Apple is losing its personality under Tim Cook, warns former creative director

“Without Steve Jobs, Apple is losing its personality,” Margi Murphy reports for The Telegraph. “That’s according to the former Apple creative director who helped Jobs build a cult following for the Apple brand. In an interview with The Telegraph, Chiat/Day director Ken Segall reveals how Steve Jobs was obsessed with creating an aura that made people ‘lust’ for his products.”

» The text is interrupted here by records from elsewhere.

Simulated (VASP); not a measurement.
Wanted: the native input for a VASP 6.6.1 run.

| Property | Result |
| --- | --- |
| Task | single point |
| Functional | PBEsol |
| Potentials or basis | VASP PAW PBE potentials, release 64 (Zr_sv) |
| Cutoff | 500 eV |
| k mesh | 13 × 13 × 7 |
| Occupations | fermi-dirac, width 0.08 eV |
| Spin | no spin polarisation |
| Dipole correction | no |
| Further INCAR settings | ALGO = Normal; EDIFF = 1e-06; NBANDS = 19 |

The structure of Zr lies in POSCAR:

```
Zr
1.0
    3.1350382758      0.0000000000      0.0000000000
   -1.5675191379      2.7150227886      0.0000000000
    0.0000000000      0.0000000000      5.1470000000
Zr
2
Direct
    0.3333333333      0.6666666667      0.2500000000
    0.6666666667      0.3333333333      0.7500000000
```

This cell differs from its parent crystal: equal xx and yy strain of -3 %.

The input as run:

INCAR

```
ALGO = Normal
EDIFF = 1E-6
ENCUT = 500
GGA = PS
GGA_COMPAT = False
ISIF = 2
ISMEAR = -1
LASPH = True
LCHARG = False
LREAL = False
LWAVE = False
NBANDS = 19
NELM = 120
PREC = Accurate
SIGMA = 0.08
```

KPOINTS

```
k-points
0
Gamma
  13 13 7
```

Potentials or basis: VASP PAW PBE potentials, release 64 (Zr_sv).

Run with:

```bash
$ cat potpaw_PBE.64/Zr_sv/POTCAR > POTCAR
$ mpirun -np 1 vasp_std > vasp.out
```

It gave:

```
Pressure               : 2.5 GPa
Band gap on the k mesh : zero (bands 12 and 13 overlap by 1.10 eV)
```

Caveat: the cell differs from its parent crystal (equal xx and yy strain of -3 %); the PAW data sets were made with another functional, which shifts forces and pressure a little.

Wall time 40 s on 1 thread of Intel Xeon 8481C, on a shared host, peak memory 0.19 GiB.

“This is something Apple is now missing, despite being one of the world’s most valuable technology companies, claims Segall. A failure to cash in on customer loyalty through emotional marketing campaigns might prove problematic for Apple as it prepares to weather a market that shows signs of cooling,” Murphy reports. “‘These days, Apple does a different campaign for a different phone which I always thought was a lost opportunity. They should be building a personality for the phone, a thing that people might want to be part of because it rises above the features of the moment.'”

“‘The passing of Steve Jobs created a completely different approach to marketing which we can see the results of,’ he adds. ‘They had some great moments and some not so great moments. As a marketer I look at that and can see the difference between Steve being there – and not being there – very clearly,'” Murphy reports. “In the late 80s, Segall took a job as Creative Director at BBDO, the ad agency handling Apple in Los Angeles, while John Sculley was chief executive officer. Segall then moved to work with Steve Jobs on his failed venture, NeXT, where he remained for three years. He was later installed again at Apple when Jobs took the reins again in 1997… Traditional companies have long counted on data, not gut instincts to make decisions and Segall feels that Apple, once a trailblazer, is no longer any different. ‘Tim Cook goes by recommendation of the people around him,’ he says. And those people are ‘a little vanilla.'”

Read more in the full article here.

MacDailyNews Take: “Vanilla,” he spat.

As we wrote in March 2013:

Steve Jobs held a three-hour meeting every Wednesday afternoon with his top agency, marketing and communications people to approve each new commercial, print ad, web ad, and billboard. Does Tim Cook? If he does, does he have anything close to Jobs’ sensibilities in this area? Judging from Apple’s marketing since Steve left the building, he does not. Therefore, Cook needs to find a marketing guru to take Steve’s place, conduct these Wednesday meetings, and hold his marketing peoples’ feet to the fire until he/she is extremely satisfied.

As we followed up in April 2014:

As Apple CEO, Steve Jobs focused on two things – product design and marketing. He was a genius at both. His talents cannot be replaced with one person. In fact, his talents in either discipline cannot be replaced by one person. Jony Ive and Phil Schiller without Jobs cannot be expected to perform as if Jobs was still working with them.

And, as we wrote this past March:

A team of people – talented people who actually get it and who are all on the same page – is an absolute necessity for Apple’s success, but it creates a problem: Jobs was a single filter. A unified mind. The founder. A group of people simply cannot replicate that. This is not to say that they cannot do great work (we believe Apple does, and will continue, to do great work) just that Apple is fundamentally affected by the loss of Steve Jobs and has to figure out a new way to work.